Numerically solving 2D poisson equation by FFT, proper units

Question

The 2D Poisson equation is:

(1)$$\frac{d^2\varphi(x,y)}{dx^2}+\frac{d^2\varphi(x,y)}{dy^2}=-\frac{\varrho(x,y)}{\epsilon_0\epsilon}$$

And in $k$-space it is in form of:

(2)$$(k_x^2+k_y^2) \phi(k_x,k_y)=-\frac{\rho(k_x,k_y)}{\epsilon_0\epsilon}.$$

To solve numerically I use complex FFT (FFTW library in C). For area of physical size L and grid of size N (grid const. h=L/N), discrete coordinates and periodic boundaries I have:

(3)$$\rho[k_x,k_y]=\frac{1}{N^2}\sum_{x=0}^{N-1}\sum_{y=0}^{N-1}\varrho[x,y]e^{-j2\pi(xk_x+yk_y)/N}$$

I can multiply both sides by $-\frac{1}{\epsilon\epsilon_0}$, then dividing $\rho[k_x,k_y]$ by $(k_x^2+k_y^2)$ at every point (taking into account that FFT output is symmetric over $k_{x}$ = N/2 and $k_y$ = N/2) I get $\phi[k_x,k_y]$. By inverse FFT:

(4)$$\varphi[x,y]=\sum_{k_x=0}^{N-1}\sum_{k_y=0}^{N-1}\phi[k_x,k_y]e^{j2\pi(xk_x+yk_y)/N}$$ I get 2D potential coming from density of charge $\varrho$. But I am missing some scaling factor in above definitions and I can not figured this out. In short what to do to match the SI units in above definitions so they fit, both in terms of Fourier transform and real result of $\varphi$. My main concern is that if I input the test charge of density $\varrho(x,y)=\frac{e}{h^2}\delta[x,y]$ in units of $C/m^2$ in the middle of area with $L=10^{-6}m$ I expect output similar to Coulomb potential $\frac{1}{r}\frac{e}{4\pi\epsilon\epsilon_0}$, but the solution differs in many orders. Why?

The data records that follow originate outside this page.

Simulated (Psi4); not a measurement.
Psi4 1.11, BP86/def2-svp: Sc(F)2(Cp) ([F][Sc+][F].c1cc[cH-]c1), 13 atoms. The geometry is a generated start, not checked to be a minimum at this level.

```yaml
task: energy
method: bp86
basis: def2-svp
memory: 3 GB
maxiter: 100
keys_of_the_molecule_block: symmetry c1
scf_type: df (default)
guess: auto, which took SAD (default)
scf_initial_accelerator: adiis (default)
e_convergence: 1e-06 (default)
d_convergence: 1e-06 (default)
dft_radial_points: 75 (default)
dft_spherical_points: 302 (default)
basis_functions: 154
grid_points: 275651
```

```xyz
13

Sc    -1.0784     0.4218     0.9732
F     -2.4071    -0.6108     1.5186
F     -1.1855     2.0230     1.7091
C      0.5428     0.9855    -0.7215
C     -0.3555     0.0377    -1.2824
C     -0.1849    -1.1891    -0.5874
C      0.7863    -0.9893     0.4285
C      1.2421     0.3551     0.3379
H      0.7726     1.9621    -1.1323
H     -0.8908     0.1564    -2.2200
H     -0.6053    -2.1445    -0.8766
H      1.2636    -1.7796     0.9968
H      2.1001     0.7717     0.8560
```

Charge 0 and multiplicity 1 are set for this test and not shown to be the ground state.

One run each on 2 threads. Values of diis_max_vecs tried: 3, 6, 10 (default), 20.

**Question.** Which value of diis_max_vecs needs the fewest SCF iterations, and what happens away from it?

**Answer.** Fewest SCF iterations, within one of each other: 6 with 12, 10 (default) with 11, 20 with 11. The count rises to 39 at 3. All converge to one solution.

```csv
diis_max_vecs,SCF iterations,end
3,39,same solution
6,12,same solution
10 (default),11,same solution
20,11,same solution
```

So I think it may be a problem with dividing by k. What should be k for this definition of discrete transform? For example $k=2\pi h/L$ or $k=2\pi x/N$

Answer 1

Ok I think I solved the problem. So to divide the density FFT by $k^2$ I need actual values of $k$ in $k$-space for my system. FFTW orders the result of transformation in so called "in-order" output, that means in first quadrant of FFT the first pixel corresponds to DC frequency and next to $k/L$ frequency ($k$ is from $0$ to $N-1$) where $L$ is length of whole system. Smallest wave length of the system is $h=L/N$, then $1/h$ is highest frequency. So $k_x$ in above equations should be changed to $2 \pi*k/L$. The coordinate $k$ should also depend on which quadrant of output fft we are, for symmetric quadrant we should use $N-k$ instead of $k$. Probably that is it.

Answer 2

Substitute $$ \varphi(x,y) = \int dx dy \phi(k_x, k_y) e^{i k_x x + i k_y y},~~\varrho(x,y) = \int dx dy \rho(k_x, k_y) e^{i k_x x + i k_y y} $$ in the first equation and this should immediately give the equation you desire. Also, just for potential future purposes, note $$ \int dx e^{i k x } = 2\pi \delta (k) $$ (See here for discussion.)